In the above formulas, A may be Ni, Co, Mn, or a combination thereof, B1 may be Al, Ni, Co, Mn, Cr, Fe, Mg, Sr, V, a rare earth element, or a combination thereof, D1 may be O, F, S, P, or a combination thereof, E may be Co, Mn, or a combination thereof, F1 may be F, S, P, or a combination thereof, G is Al, Cr, Mn, Fe, Mg, La, Ce, Sr, V, or a combination thereof, Q may be Ti, Mo, Mn, or a combination thereof, I may be Cr, V, Fe, Sc, Y, or a combination thereof, and J may be V, Cr, Mn, Co, Ni, Cu, or a combination thereof.
For example, LiCoO2, LiMnxO2x (wherein x=1 or 2), LiNi1−xMnxO2, (wherein 0<x<1), LiNi1−x−yCoxMnyO2 (wherein 0≤x≤0.5, 0≤y≤0.5, and 1−x−y>0.5), LiFePO4, or the like may be used.
Of course, a compound having a coating layer on a surface of the compound may be used, or a mixture of the compound and a compound having a coating layer may be used. The coating layer may include a coating element compound of an oxide or hydroxide of the coating element, an oxyhydroxide of the coating element, an oxycarbonate of the coating element, or a hydroxycarbonate of the coating element. A compound constituting the coating layer may be amorphous or crystalline. The coating element included in the coating layer may include Mg, Al, Co, K, Na, Ca, Si, Ti, V, Sn, Ge, Ga, B, As, Zr, or a mixture thereof. In a process of forming the coating layer, any coating method may be used as long as the compound may be coated with such elements through a method (for example, a spray coating method or a dipping method) that does not adversely affect physical properties of the positive electrode active material. Since the coating method is known well to those who work in the related field, a detailed description thereof will be omitted.
As the conductive agent, a material is not particularly limited as long as the material has conductivity without causing a chemical change in a battery. For example, the conductive agent may include graphite such as natural graphite or artificial graphite, carbon black such as carbon black, acetylene black, Ketjen black, channel black, furnace black, lamp black, or summer black, a conductive fiber such as a carbon fiber or a metal fiber, fluorinated carbon, a metal powder such as an aluminum or nickel powder, conductive whiskey such as zinc oxide or potassium titanate, conductive metal oxide such as titanium oxide, a conductive agents such as a polyphenylene derivative, or the like.

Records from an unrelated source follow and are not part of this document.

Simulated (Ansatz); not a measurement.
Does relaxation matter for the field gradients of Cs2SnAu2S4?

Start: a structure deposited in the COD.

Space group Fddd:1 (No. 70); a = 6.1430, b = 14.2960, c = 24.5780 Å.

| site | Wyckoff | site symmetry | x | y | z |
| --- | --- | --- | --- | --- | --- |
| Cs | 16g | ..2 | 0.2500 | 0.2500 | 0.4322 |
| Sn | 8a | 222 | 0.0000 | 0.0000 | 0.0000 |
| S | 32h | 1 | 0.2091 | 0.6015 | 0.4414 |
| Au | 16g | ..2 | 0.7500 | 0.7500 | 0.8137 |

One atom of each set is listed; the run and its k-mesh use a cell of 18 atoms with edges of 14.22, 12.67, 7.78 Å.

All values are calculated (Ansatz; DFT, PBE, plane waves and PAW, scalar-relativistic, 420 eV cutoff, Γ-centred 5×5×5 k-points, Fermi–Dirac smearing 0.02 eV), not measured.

A content of the conductive agent may be in a range of 1 wt % to 20 wt % with respect to the total weight of the positive electrode active material composition.
The binder is a component that assists with binding between an active material and a conductive agent and with binding with a current collector. The binder may be typically added in a content of 1 wt % to 30 wt % with respect to the total weight of the positive electrode active material composition. Examples of the binder may include polyvinylidene fluoride (PVDF), polyvinylidene chloride, polybenzimidazole, polyimide, polyvinyl acetate, polyacrylonitrile, polyvinyl alcohol, carboxymethyl cellulose (CMC), starch, hydroxypropyl cellulose, regenerated cellulose, polyvinylpyrrolidone, tetrafluoroethylene, polyethylene, polypropylene, polystyrene, polymethylmethacrylate, polyaniline, acrylonitrile butadiene styrene, a phenol resin, an epoxy resin, polyethylene terephthalate, polytetrafluoroethylene, polyphenylene sulfide, polyamideimide, polyetherimide, polyethersulfone, polyamide, polyacetal, polyphenylene oxide, polybutylene terephthalate, an ethylene-propylene-diene ter-polymer (EPDM), sulfonated EPDM, styrene butadiene rubber (SBR), fluoro rubber, various copolymers, and the like.
N-methylpyrrolidone, acetone, or water may be used as the solvent, but the present disclosure is not limited thereto. Any solvent usable in the art may be used. A content of the solvent may be in a range of, for example, 10 parts by weight to 100 parts by weight with respect to 100 parts by weight of the positive electrode active material. When the content of the solvent is within the above range, it is easy to form an active material layer.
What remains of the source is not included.